“UAE banks are expected to at least maintain first-half 2019 numbers for the remainder of the year, which roughly equates to a full-year profitability figure of around Dh38-Dh40 billion. Most of the gains are expected on the back of increased cost-cutting in non-core segments and further consolidation in the banking space. Overall numbers for 2019 are expected to above 2018 numbers,” said Vijay Valecha, chief investment officer at Century Financial.
M.R. Raghu, head of research at the Kuwait Financial Centre, said aggregate earnings of UAE banks is expected to grow by 5-6 per cent in the second half compared to the same period last year.
“Despite a positive outlook on the UAE economy, credit growth has been primarily driven by government sector while private sector credit uptake has been soft. Other factors also indicate that there won’t be a major difference in profitability during the second half of the year as compared to the firsthalf. Therefore, it seems highly unlikely that the year-on-year earnings growth of UAE banks for the full-year 2019 will surpass that of 2018,” he said.

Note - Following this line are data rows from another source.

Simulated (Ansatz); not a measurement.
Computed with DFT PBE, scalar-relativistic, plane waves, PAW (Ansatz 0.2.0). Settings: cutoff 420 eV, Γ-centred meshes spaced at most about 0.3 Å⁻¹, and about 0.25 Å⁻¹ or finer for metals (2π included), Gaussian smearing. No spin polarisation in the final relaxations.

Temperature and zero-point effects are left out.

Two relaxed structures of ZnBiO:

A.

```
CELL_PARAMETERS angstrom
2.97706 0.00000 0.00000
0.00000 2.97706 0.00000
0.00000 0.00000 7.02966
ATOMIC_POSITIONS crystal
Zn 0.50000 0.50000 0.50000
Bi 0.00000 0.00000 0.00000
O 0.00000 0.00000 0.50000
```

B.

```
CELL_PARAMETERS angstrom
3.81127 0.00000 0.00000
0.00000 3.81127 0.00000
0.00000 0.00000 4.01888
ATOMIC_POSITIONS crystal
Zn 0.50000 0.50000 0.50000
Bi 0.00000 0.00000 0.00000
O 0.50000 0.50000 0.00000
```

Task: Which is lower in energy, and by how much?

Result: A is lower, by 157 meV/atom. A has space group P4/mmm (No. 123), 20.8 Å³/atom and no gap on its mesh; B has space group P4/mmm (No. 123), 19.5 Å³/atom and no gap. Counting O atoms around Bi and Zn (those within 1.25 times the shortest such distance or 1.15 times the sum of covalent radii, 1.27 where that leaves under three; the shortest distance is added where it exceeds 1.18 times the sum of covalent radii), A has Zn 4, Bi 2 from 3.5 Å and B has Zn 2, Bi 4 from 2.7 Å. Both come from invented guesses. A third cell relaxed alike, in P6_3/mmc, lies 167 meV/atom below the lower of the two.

The aggregate net income of 12 domestic banks in the UAE that have disclosed their first-half results amounted to Dh22.06 billion, translating to a year-on-year increase of 8 per cent compared to the first half of 2018. Eleven out of the 12 that have come out with their half-yearly numbers so far have seen a year-on-year increase in their net profits during the first half, with five of them exhibiting double-digit growth, Raghu noted.
The numbers reported so far from big lenders like Emirates NBD, Dubai Islamic Bank (DIB) and First Abu Dhabi Bank (FAB) indicate increasing probability. Emirates NBD group posted net profit of Dh7.5 billion, up 49 per cent year-on-year.
Similarly, DIB’s net profit increased 13 per cent on the back of a solid rise in total income, which was up 25 per cent. FAB reported a 4 per cent rise in net profit to Dh6.3 billion. Numbers from Abu Dhabi Commercial Bank were somewhat lacklustre as a recently-announced merger takes a full-fledged affect, Valecha pointed out.
Valecha said funding cost pressures are likely to impact banks amidst increased competition for deposits and tighter liquidity in the second half. “As such, with any more tightening in liquidity, banks could take this as an opportunity to readjust their business models based on current scenarios.”
Raghu noted that the US Federal Reserve rate cuts, trade slowdown, Abu Dhabi’s fiscal stimulus, Expo 2020 and Dubai’s property market are expected to dictate the profitability of UAE banks during the rest of the year.
As witnessed in the first half, government and its related entities are expected to drive credit growth due to the pick-up in project activity in Abu Dhabi due to the fiscal stimulus and projects related to Dubai’s Expo 2020.
The expected Fed rate cuts in the second half of the year could potentially bring down the funding costs of banks and increase the demand for borrowing. However, due to the competitive nature of the UAE banking sector, pricing of loans could be a challenge for banks, ultimately affecting their net interest margins, Raghu added.
He said a dip in Dubai’s property market could continue to be a pain point, leading to a rise in provisioning. Trade tensions at a global level are also expected to have a knock-on effect on the demand for oil, resulting in the fall of crude prices, which would in turn affect the UAE’s economy.
Valecha said Islamic banking continues to outpace growth in conventional banking as both Muslims and non-Muslims alike seek more ethical ways to deposit their money and seek new loans.
“In order to suit the requirements of Generation Z and millennials, most UAE banks are coming up with more tech-savvy and customer-centric products and services that provide ease of access. While conventional banking leads the way in terms of technology adoption, the Islamic segment is about to grow in similar fashion as the banking network caters to requirement of the young generation,” he adds.
Raghu also believes that Islamic banking has been showing significant traction in the UAE in recent times, with the demand for Islamic banking products growing among customers.
“Growth in Islamic banking assets during the period has also been better than that of conventional assets. Profitability of both conventional and Islamic banks have been positive in recent quarters. The trend is likely to remain the same with earnings of domestic banks growing by roughly 6-7 per cent for the full-year 2019 compared to 2018,” he concluded.